The only substitute for good manners is fast reflexes.

When everything's coming your way, you're in the wrong lane, going the wrong way.

Experience is something you don't get until just after you need it.

For every action, there is an equal and opposite criticism.

He who hesitates is probably right.

No one is listening until you make a mistake.

Success always occurs in private and failure in full view.

The colder the X-ray table, the more of your body is required on it.

The hardness of the butter is directly proportional to the softness of the bread.

The severity of the itch is inversely proportional to the ability to reach it.

To steal ideas from one person is plagiarism; to steal from many is research.

To succeed in politics, it is often necessary to rise above your principles.

You never really learn to swear until you learn to drive.

The sooner you fall behind, the more time you'll have to catch up.

A clear conscience is usually the sign of a bad memory.

If you must choose between two evils, pick the one you've never tried before.
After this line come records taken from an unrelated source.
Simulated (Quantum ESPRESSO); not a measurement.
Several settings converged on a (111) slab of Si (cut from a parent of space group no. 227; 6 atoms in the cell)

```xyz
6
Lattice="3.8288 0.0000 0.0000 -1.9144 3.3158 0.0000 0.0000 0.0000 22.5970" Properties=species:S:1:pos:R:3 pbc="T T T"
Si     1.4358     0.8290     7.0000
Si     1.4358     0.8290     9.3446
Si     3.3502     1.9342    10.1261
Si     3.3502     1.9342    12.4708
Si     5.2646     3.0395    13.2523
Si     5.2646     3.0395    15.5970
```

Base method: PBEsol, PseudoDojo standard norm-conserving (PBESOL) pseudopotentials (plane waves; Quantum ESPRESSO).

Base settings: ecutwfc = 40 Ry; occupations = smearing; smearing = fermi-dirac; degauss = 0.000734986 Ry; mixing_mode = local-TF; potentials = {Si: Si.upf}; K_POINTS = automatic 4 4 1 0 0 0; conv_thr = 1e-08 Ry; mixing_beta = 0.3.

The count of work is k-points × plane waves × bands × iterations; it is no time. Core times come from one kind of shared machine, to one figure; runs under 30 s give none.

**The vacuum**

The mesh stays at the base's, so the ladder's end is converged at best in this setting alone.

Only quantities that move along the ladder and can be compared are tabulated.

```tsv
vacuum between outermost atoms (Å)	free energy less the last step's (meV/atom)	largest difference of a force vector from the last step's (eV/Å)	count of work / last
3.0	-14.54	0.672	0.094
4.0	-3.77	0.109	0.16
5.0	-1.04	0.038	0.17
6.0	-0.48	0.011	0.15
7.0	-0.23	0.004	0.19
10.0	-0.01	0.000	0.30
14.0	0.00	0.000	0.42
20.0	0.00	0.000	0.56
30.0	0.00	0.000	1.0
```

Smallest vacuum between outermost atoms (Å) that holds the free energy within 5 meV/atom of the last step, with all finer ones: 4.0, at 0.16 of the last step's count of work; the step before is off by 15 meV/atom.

A fool and his money are soon partying.

Plan to be spontaneous tomorrow.

Always try to be modest. And be proud of it!

If you think nobody cares about you, try missing a couple of payments.

Everybody repeat after me... "We are all individuals."

Hell hath no fury like the lawyer of a woman scorned.

Bills travel through the mail at twice the speed of checks.

Borrow money from pessimists-they don't expect it back.

Half the people you know are below average.

42.7 percent of all statistics are made up on the spot.